It almost sounds like a joke.

This is the offense that all of the pundits said would win the Colorado Rockies their first-ever National League West crown.

This is the offense that needed to help this Colorado Rockies team win five-out-of-six on this road trip and after five games has scored a grand total of seven runs.

It doesn’t take an expert to figure out that averaging 1.2 runs per game is not going to do the job.

While the playoffs are a pipe dream for a club that looks like the offseason can’t get here quick enough, the least they could do is show up to play when their ace, Ubaldo Jimenez is on the mound.

On Saturday, Jimenez looked like he had no-hit stuff again. In the fourth inning, he gave up a double to Justin Upton to break up the no-hit bid. Two batters later, Upton scored on a wild pitch to end the shutout threat.

Two innings later, Upton smacked a two-run homer to left field on a hanging breaking ball to make the start look far less dominant than it actually was.
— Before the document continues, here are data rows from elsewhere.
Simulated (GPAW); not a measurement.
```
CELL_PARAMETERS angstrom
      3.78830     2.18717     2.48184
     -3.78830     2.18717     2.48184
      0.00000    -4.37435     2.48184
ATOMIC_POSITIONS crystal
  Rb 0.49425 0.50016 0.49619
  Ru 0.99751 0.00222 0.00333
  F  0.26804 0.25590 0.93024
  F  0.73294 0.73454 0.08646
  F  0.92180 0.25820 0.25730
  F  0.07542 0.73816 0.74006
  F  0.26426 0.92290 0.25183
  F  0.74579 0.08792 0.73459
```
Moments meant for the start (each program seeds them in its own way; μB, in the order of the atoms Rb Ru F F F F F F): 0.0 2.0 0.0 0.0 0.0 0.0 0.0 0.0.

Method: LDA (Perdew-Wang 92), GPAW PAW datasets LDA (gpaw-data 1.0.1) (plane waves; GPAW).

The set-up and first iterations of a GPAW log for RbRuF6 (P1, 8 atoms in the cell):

How dare Jimenez ask this Rockies offense to pick him up after a bad pitch? Didn’t Jimenez know that the offensive gas tank was running on empty after putting up a whopping three runs on Friday night?

To ask this offense to score three runs two nights in a row is like asking Sarah Palin to give Barack Obama a big bear hug. It just isn’t going to happen.

Sorry folks, this team is done.

The only people that still care about how the Rockies perform are not the ones putting on a uniform everyday. Even Jim Tracy, Mr. Optimist, had a dead-pan look on his face when the Diamondbacks put up their third run.

The question remaining is not whether the Rockies will make the playoffs; they won’t. It is not whether Ubaldo Jimenez will win the Cy Young; he won’t.

The only question remaining is when, and if, the Rockies will show hitting coach Don Baylor the door.

Someone has to take the blame when a team with as much talent as the Rockies possess falls flat on their faces.

If one or two guys found themselves in season-long slumps, it wouldn’t be Baylor’s fault.

When more than half of the club’s regular players are having the worst season of their careers, it is time to make a change.

Make no mistake, the problem is not that the Rockies are not hitting. The problem is that the approach they take at the plate is non-existent.

Watch closely. When Ian Stewart, Chris Iannetta and Clint Barmes come to the plate, is it just coincidence, or are they constantly stuck in 0-2 and 1-2 counts?

There is a reason for that. In Stewart and Iannetta’s case, they are not aggressive enough. Pitchers know that they will not fire on the first pitch, so they groove it across the plate.

For Barmes, it is quite the opposite problem. He comes out swinging. Pitchers know that, so they throw a slider outside and in the dirt. More often than not, Barmes waves at it and either misses or hits a weak popup to the second baseman.

Those are just three examples. The team as a whole is far too homer-happy. With runners on base, a single usually does the trick.

A home run is nice, but when a guy like Barmes, who has eight home runs on the season is swinging for the big fly, it just doesn’t make sense.

If the approach at the plate is off, blame shifts from the players to the coaches. In this case, Don Baylor.